For controlling the surface degradation under abrasive wear conditions, the surface modification can be designed to have requisite hardness while that for solid particle erosion can be done by developing engineered surfaces having suitable combination of both hardness and toughness. However, abrasion and erosion occurring either in the corrosive environment or at high temperature make the job of surface engineers more complex primarily because of the need of contradicting design property requirement and entirely different nature of operating mechanisms which cause surface damage.
2.3 Types of Wear and Mechanisms and Classical Governing Laws
Wear is one of the most commonly encountered surface degradation mechanism in which gradual and progressive loss of material from the functional surface takes place. This uncontrolled and non-uniform loss of material from the surfaces results in surface undulation and increases surface roughness which eventually leads to change in the size and shape of component to such an extent that it promotes other surface degradation mechanisms, weakens the component and makes it prone to mechanical failure under static or dynamic service loads, and leads to improper movement or malfunction of other mating components or the entire system.
Wear of material from the functional surfaces of engineering components primarily occurs through common mechanisms such as adhesion, abrasion, erosion, corrosion, surface fatigue, fretting. Adhesion, abrasion, and corrosion together contribute to more than 80% of material loss from the engineering components in general. However, the percentage contribution of each wear mechanism varies appreciably with the change of sector such as transport, mining, machinery. In the following sections, the basic principle and factors affecting material loss based on the above wear mechanisms are presented.
2.3.1 Adhesive Wear
Mechanical interlocking: The interaction of asperities at the mating surfaces forms mechanical joints owing to the interlocking of surface irregularities due to deformation. Moreover, the strength of such cold weld bond at the interface is primarily governed by the work hardening of surface layers owing to deformation, thus making the surface layers harder than the subsurface layers and core materials.
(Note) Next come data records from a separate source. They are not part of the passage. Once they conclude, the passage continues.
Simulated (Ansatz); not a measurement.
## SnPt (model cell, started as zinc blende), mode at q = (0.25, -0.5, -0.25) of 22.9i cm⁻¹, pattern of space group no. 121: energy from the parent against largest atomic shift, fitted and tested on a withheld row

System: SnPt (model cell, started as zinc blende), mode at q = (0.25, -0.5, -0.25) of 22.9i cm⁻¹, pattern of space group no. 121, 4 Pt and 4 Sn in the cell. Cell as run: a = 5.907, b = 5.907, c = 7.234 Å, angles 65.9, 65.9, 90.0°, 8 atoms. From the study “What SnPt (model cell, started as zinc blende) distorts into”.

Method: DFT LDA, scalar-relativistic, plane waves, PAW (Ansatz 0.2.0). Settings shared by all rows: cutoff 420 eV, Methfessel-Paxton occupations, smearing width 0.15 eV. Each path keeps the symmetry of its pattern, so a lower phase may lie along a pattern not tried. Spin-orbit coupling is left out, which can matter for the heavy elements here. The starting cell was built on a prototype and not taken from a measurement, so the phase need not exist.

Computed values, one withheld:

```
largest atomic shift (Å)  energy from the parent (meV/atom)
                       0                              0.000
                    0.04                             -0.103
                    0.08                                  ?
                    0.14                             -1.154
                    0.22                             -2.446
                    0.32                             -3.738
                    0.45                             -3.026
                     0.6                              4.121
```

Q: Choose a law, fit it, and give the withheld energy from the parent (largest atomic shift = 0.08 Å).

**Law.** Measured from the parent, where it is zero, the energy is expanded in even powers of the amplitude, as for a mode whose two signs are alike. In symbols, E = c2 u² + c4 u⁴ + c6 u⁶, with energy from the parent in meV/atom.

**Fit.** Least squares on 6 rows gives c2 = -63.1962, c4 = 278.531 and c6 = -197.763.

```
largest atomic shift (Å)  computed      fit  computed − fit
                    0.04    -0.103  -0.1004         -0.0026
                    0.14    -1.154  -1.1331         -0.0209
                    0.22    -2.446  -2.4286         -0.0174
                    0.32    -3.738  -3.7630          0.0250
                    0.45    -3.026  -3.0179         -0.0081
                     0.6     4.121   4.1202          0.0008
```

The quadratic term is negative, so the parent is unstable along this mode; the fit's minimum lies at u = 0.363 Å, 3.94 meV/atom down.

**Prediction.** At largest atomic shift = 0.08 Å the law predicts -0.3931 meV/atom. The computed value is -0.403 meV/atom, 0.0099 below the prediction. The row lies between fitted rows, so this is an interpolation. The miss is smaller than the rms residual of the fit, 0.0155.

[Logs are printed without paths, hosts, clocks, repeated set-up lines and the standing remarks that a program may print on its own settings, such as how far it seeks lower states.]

Electron exchange: The development of metallic bond at the interfaces through the exchange of free electrons from one side to other (high energy to low energy side) happens very rapidly when contacts are established just for a fraction of second such as in the case of sliding.
Diffusion under high temperature at the interface for longer duration leads to the diffusion of alloying elements present in the mating components. Diffusion begins from the areas where direct metal-to-metal contacts exist, and this leads to the development of diffusion at the interfaces.
Bonds formed at the interface do not affect the surfaces of interacting components until the relative movement takes place. For relative movement to happen between the mating surfaces, these bonds must be broken. The fracture of interfacial bond preceding the relative motion can occur from any of the three regions: (a) just at the bond interface, (b) subsurface layer zone of mating one component, or (c) other component whichever is weak. In general, the interface bonds are found stronger than subsurface layers due to the work hardening effect of plastic deformation of the surface layers. Therefore, a small lump of metal is detached generally from the subsurface layers of weaker component of the two interacting members. These particles initially tend to roll and plow at the interacting surfaces due to relative motion. Continued removal of material from the functional surfaces helps these particles to grow. Eventually, these are pushed out from the interface in the form of mostly black oxidized wear debris. The presence of this work hardened piece of metal at the interface can act as the third body for abrasion to take place and increase loss of materials from the surfaces.
The resistance to breaking bonds developed at the interfaces primarily determines the force (friction force) required to have the relative movement. All factors encouraging the formation of strong interfacial bonds between the matting components would lead to increase in the wear and friction effects. There are numerous factors and some of them are: the presence of asperities, load (influencing the true stress at contact area), contact duration, surrounding (atmospheric gases or vacuum), counter surface, metallic intimacy, complexity of microstructure, hardness of mating components, extent of work hardening owing to deformation of near-surface layers, etc.
These factors can be grouped under two headings: (a) service or sliding conditions such as load, relative speed (affecting interface contact duration), interface medium, or air (if any) affecting the metallic intimacy, and (b) material-related parameters such as surface roughness, hardness, ductility, work hardening tendency, complexity of structure, presence of nonmetallic components (such as ceramics, polymers).
In general, increase in normal load (so true stress), surface roughness (so depth and height of troughs and peaks, respectively), contact duration at the interface (at low relative velocity between mating parts), absence of active or oxidative environment, vacuum, inert environment, or absence of lubricant, and high temperature increase the interfacial bonding tendency which in turn enhances the wear and frictional losses.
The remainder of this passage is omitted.